Iran Faces Long-Term Banking Woes Under Terror-Finance Watchdog Action
24 Feb 2020

Iran is facing long-term financial isolation under new sanctions levied by the global terror-finance watchdog Friday, sending a stout warning to Pakistan, which was given additional time to put its own house in order.

The Financial Action Task Force’s action against Iran was made more permanent by a little-noticed clause that gives the U.S. and its allies the ability to block removal of the sanctions even if Tehran adopts new antiterror and money-laundering regulations. The blacklisting and associated sanctions are expected to further choke Iran’s remaining financial and trade ties and politically isolate the country.

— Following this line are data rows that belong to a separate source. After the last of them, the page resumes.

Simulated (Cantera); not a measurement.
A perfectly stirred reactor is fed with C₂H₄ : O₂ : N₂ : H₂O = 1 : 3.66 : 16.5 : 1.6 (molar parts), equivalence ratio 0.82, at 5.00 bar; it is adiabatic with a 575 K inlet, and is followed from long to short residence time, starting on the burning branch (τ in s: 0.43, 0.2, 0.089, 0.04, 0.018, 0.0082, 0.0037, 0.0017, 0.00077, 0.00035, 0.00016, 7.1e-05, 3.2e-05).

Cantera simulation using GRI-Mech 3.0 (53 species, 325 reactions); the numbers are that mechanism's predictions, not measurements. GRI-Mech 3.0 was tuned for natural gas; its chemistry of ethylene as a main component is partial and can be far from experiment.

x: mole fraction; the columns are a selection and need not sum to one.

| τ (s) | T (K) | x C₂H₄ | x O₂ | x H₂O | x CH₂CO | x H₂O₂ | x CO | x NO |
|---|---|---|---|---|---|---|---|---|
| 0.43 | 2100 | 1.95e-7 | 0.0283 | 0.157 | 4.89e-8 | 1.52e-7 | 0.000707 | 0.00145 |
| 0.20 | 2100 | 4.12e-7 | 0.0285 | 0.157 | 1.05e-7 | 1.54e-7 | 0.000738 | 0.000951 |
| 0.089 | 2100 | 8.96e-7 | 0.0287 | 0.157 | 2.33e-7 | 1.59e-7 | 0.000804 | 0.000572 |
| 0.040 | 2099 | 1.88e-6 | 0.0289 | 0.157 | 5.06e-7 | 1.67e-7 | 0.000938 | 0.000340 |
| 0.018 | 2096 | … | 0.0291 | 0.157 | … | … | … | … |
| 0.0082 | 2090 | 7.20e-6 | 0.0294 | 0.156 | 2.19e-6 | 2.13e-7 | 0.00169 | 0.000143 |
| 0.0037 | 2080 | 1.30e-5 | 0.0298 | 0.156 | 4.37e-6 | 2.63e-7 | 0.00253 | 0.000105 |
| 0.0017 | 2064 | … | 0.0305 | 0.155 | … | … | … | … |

Although the FATF gave Pakistan a reprieve from its own blacklisting, the action against Tehran puts Islamabad on notice of the consequences it risks if it fails to meet the Paris-based watchdog’s recommendations.

The FATF said it may take action if Pakistan doesn’t make progress by June in prosecuting and imposing criminal penalties in terrorist-financing cases. The watchdog could advise financial institutions to place transactions with Pakistan under additional scrutiny, it said.

The FATF, which was established in 1989 by the Group of Seven leading nations, sets standards and monitors anti-money-laundering and counterterrorism-financing laws.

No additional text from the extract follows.